"Army to revamp for post-Afghanistan era; Special Forces, drones, cyber capabilities key" by Ernesto Londoño | Washington Post, October 21, 2012
FORT POLK, La. — Shortly after dark, the paratroopers jumped out of C-130s into a Caspian Sea country teeming with mayhem, political unrest, and insurgents.
Their first mission was to prevent a US consulate from being overrun.
Then they were to repel an invasion by a hostile neighboring nation that was after oil wealth of the fictional country of Atropia. If all went according to plan, the mission would last no longer than a few weeks.
A protracted ground war this was not.
The training exercise — which kicked off in this Army base in Louisiana this month — is among the first the US Army has designed in an effort to overhaul the country’s fighting force as the war in Afghanistan draws to a close.
The withdrawal of US combat forces from Afghanistan by the end of 2014 will conclude a chapter of expensive and unpopular war in that country and in Iraq that began more than a decade ago and has led to the deaths of more than 6,000 American troops.
And how many Iraqis and Afghans were killed based on mouthpiece media lies?
The new Army, senior military leaders say, must become more nimble, its officers more savvy, and its engagements more nuanced and almost certainly shorter. The lessons of the Arab Spring weigh heavily on war planners, with an array of threats looming in the Middle East and elsewhere. A high premium is being placed on devising the proper use of Special Forces, drones, and cyber capabilities....
The transition is fraught with challenges. The Pentagon has been ordered to slash its budget by $487 billion over the next decade. As part of that effort, the Army intends to shrink from its 2010 wartime peak of 570,000 active-duty soldiers to 490,000 in 2017.
The soldiers involved in the exercise here are tasked with helping an allied nation push back an invading force, while battling two insurgencies.
What about when WE ARE the INVADERS (a far more likely possibility)?
Special Forces working closely with conventional units and troops have been ordered to show deference to American civilian officials with vast experience in the country.

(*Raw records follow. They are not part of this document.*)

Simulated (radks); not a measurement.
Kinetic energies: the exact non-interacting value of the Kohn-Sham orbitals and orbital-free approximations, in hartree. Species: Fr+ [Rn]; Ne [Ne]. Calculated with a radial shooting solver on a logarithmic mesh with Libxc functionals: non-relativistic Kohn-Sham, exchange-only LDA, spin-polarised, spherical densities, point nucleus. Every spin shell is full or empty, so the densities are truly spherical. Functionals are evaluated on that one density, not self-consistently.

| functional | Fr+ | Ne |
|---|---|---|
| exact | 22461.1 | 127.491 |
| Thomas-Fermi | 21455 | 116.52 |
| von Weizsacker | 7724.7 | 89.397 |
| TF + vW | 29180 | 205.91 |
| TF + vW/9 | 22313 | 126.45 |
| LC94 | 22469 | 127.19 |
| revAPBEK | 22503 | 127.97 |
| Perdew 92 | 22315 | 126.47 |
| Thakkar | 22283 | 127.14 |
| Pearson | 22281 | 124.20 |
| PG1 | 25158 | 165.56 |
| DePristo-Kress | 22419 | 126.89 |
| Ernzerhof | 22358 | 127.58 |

‘‘As we focus the Army for what we think the next conflict is going to look like, we need to be mindful that it will require closer cooperation among State, Defense, and intelligence agencies working together to fulfill the mission,’’ said Robert Mosher, a retired Foreign Service officer playing the role of an embattled consul general in the exercise.
I was told it was going to be Iran.
To make the training more realistic, a would-be consulate was created as part of a fake village that had previously been built for the training of soldiers deployed to Iraq and Afghanistan. Surrounding woods became Atropia, a battlespace for roaming soldiers from the 82nd Airborne Division.
Colonel Bill Burleson, a commander at the Joint Readiness Training Center, said today’s Army is more battle-tested than it has been in decades.
Which is why it is riddled with PTSD.
But the flurry of threats — ranging from hostile nations with nuclear programs, a possible war between Israel and Iran, and burgeoning insurgencies in North Africa and the Arab world — can be dizzying to contemplate, he said.
‘‘We’ve got tremendous operational experience after 10 years-plus of fighting,’’ he said. ‘‘What we’ve set out to do is put together a training exercise that trains for the uncertainty and ambiguity of the future.’’
A key challenge, Army officials acknowledge, will be retaining top talent as midcareer officers and enlisted soldiers mull new job prospects and the era of major land wars ends.
What job prospects?
Frederick Wellman, a retired Army lieutenant colonel who runs a public relations firm focused on defense and veterans issues, said the thought of a peacetime job will probably be jarring for troops who have spent a decade at war.
So re-up. You'll be lucky to find a job, I don't care what the lying, agenda-pushing AmeriKan media says.